What Does a Cremation Oven Look Like?

What Does a Cremation Oven Look Like?The cremation process is difficult for many people to picture happening to their loved one’s remains. Unlike burial, which gives a feeling of calm quiet and eternal rest, cremation is hot, messy, and oftentimes frightening. You might be afraid that the body won’t be treated with respect, or that the incredibly high temperatures required to break a body down are uncontrolled and dangerous.

While historical cremation practices might hold this to be true, modern-day cremation and cremation ovens are quite safe, sanitary, and practical. The cremation process is regulated so that it becomes more of a scientific breakdown of bodily remains than a blazing inferno, with the result that it is actually more decorous than the slow decay of a body underground.

The Cremation Oven

The cremation oven (also known as the cremation chamber or cremation furnace) looks much like a pizza oven in a commercial kitchen. The outside is usually made of stainless steel and other sleek metals, with electric panels for regulating the cremation process. The inside is a little more rustic, as it is lined with high-density fiber bricks that are designed to withstand incredibly high temperatures without wearing down too quickly. (These do wear down eventually, however, and have to be regularly replaced.)

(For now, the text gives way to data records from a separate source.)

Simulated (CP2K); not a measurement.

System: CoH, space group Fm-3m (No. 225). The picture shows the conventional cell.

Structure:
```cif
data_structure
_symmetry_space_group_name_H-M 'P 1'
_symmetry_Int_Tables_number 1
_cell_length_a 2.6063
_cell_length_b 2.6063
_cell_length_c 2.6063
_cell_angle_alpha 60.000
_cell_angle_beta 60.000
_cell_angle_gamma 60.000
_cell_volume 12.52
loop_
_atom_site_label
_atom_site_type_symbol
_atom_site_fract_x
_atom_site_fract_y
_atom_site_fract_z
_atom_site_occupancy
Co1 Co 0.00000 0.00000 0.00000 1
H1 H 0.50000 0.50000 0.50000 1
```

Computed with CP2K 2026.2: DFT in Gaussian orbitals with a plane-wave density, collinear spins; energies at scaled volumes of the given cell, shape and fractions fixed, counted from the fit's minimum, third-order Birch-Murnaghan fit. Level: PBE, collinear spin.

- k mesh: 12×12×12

Contrary to expectation, the flame portion of cremation doesn’t come from a fire actually in the chamber. Because you need a very high heat for a very concentrated period of time, the oven itself blasts a flame on the body from an above incineration chamber, all of it manufactured via electricity rather than the burning of fuels. This flame breaks down the body’s tissues, while the heat retained by the bricks helps to eliminate the natural moisture so that what remains is ash and larger pieces of bone.

What Does a Cremation Oven Look Like?

The cremated remains that are removed from the cremation oven once it has cooled down look very little like the ashes you receive in an urn or box later. They are usually processed in a grinder to break down any bones before you are given the remains.

Complexity of Cremation Ovens

The cremation process described above is fairly typical, but it doesn’t take into account the complexity of a cremation oven as a piece of equipment. Whenever you are dealing with such high temperatures and more than one body being cremated in a day, it’s important that the equipment is able to handle it.

That’s why cremation ovens are made of so much more than the brick-lined chamber where your loved one will be laid to rest. Like a fireplace or oven in your home, it’s necessary for there to be exhaust fans, air dampers, circulation pumps, and flue ducts. All of these work together to regulate temperatures and ensure air quality as the remains are broken down.

Cremation isn’t always a pretty process, but it has come a long way from the funeral pyres of centuries past. Although few of us will ever get an opportunity to see a cremation oven in use, you can rest assured that cremation is a highly regulated and streamlined act designed to maximize the dignity of the disposal of your loved one’s human remains.